It finally happened. The bus pulled up at 5:30 a.m. and I was fast asleep. Exhaustion had taken over. The driver had a half hour wait while I got ready. The shoot was set for 8 a.m. but there was still the business of picking up everyone and allowing them time for breakfast. Getting up late and rushing to get on the bus left me feeling unprepared for the day with the nagging feeling that I was forgetting something.
The first scene was at a tattoo parlour in St. John’s. Howard was the special effects makeup person that morning putting a scar on Aisha’s belly. He did a good job. It was not his first time as an FX artist. He created the blood and bruises in our second film project “No Seed.” The scenes went well, interrupted occasionally by the traffic on the busy street outside as the city came alive.

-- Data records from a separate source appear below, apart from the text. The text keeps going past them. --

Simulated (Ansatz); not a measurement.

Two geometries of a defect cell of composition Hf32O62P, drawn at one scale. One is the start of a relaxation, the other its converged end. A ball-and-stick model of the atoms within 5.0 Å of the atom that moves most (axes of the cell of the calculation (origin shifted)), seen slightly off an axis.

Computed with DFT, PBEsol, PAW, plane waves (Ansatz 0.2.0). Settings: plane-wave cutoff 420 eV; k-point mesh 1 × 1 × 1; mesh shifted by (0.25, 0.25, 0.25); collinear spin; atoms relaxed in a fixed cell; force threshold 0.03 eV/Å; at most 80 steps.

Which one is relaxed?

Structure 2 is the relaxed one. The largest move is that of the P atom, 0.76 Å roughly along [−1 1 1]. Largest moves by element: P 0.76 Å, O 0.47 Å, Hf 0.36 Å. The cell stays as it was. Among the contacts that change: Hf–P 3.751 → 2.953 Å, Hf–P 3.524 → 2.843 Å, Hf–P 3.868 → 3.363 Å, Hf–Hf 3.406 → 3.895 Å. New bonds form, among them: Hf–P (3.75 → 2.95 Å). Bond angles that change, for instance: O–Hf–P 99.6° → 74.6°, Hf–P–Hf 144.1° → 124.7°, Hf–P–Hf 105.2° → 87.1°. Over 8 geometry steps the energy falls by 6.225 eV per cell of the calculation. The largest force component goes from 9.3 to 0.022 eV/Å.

The near disaster was professor Berry falling off a bench. I didn’t see it. I heard it! A very loud thud had all of us scrambling to see what had happened. Turns out he could have dislocated his shoulder. But he bounced up quickly saying he was ok. His arm looked red and bruised. First Aid was applied by Mrs. Berry…no not his wife, his Mom. Mrs. Jean Berry (an acclaimed professional artist and the professor’s mother) joined the crew for the last 10 days of production. She called it “a working vacation” as her son put her to work as a production assistant. As part of the crew mother Berry also climbed up the steep hill to the cave in Barbuda carrying a camera case. She credited her recently deceased husband for her passion for adventure and the outdoors. The next shoot was an office scene at Regional Publications. They allowed us to use their office for a scene, opening up on a Saturday. This scene involved Brent and introduced a new day player Cathia Christopher to the cast and crew. By the time we wrapped on that scene, I was concerned about time. We had two more scenes to shoot outdoors and it was already 3:30 p.m. Carl Bradshaw was in the next two scenes. He had to be picked up at the hotel and brought to the location. It became a game of beat the sunset. What did I forget? Bradshaw’s props! One of the rings and his sunglasses. There was a 20-minute wait for the sunglasses. As for the ring, there was not enough time to go back to my house. It was a wide shot thank God.
When we got to the final location of the day it was 5:30 p.m. we had one hour to shoot the scene. We were losing light fast and the mosquitoes were out in full force. I stayed in the van while the cast and crew went to shoot the scene in an open field. Farmer Brenda Farrell played “Dada Mae”. We first met Brenda 15 years ago and a chance meeting at Wallings Dam in March during professor Berry’s location scouting visit landed her a part in the movie.
Brenda is a natural entertainer who has longed for the stage and the spotlight to show what she can do. When she heard we were doing a movie she said “put me in dey nuh.” Berry clearly taken by her quick wit and her strong presence said yeah “why don’t you guys put her in the movie”. Brenda thought we were joking until Howard showed up at her door with the script and later with Carl Bradshaw. She was struck dumb…but not for long. If I am to believe the reports (because I stayed in the van) Brenda, Bradshaw and Promise created magic on the screen and the fading light giving way to a sunset added a golden glow to their beautiful black skin.
When it was over Brenda confessed to an attack of nerves fuelled by the number of people around. Bradshaw’s presence did draw a couple of fans to the location.